Volume 717: debated on Monday 1 March 2010


My right honourable friend the Lord Chancellor and Secretary of State for Justice (Jack Straw) made the following Written Ministerial Statement on Friday 26 February 2010.

I yesterday laid before each House a copy of the Government’s response to the 30 Year Rule Review (Cm 7822). Copies of this document are available in the Libraries of both Houses and also in the Vote Office and the Printed Paper Office.

This publication will further the Government’s plans to increase the accessibility of public information to improve the culture of openness and transparency in public life.

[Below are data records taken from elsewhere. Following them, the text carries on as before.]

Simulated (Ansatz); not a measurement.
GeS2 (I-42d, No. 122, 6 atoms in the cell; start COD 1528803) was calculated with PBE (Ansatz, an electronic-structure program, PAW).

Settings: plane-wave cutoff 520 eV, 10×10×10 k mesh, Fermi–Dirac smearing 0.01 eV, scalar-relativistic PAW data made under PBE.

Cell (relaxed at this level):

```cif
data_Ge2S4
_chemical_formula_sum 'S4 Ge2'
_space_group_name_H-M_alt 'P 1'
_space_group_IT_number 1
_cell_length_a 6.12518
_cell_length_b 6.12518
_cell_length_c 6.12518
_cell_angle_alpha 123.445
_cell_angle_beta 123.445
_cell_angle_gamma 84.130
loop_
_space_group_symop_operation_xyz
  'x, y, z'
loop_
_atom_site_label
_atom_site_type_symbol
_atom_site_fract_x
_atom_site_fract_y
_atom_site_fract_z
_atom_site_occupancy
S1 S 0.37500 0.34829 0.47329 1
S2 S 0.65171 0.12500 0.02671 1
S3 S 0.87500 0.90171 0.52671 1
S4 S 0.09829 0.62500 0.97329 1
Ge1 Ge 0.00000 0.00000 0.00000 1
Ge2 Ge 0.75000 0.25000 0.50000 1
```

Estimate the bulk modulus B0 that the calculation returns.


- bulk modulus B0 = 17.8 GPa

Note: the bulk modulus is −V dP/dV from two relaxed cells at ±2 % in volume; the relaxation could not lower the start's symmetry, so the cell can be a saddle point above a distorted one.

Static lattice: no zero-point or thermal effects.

The right to access information has become a cornerstone of our democracy. On 25 October 2007, my right honourable friend, the Prime Minister, announced an independent review of the 30-year rule. The review, chaired by Paul Dacre, published its findings in January 2009. The Government have carefully considered those findings.

As my right honourable friend, the Prime Minister, announced on 10 June 2009 (Official Report, Commons, 10 June 2009 col. 797) the Government plan to reduce the rule to 20 years via amendments to the Public Records Act 1958 and the Freedom of Information Act 2000. The Government believe that a 20-year rule offers the best balance between openness, affordability and the protection of the public interest in good government.

The new information access arrangements set out in the Government’s response to the 30-year rule review will provide earlier access to a wide range of public documents, while also ensuring that we are able to protect the most sensitive information and the constitutional relationships that underpin our system of government.

In order to bring forward these important proposals the Government yesterday tabled amendments to the Constitutional Renewal and Governance Bill. Those amendments also provide protection to Royal records.

I would like to express my gratitude to Paul Dacre, and his two colleagues on the review Sir Joseph Pilling and Professor Sir David Cannadine for all their work on the review.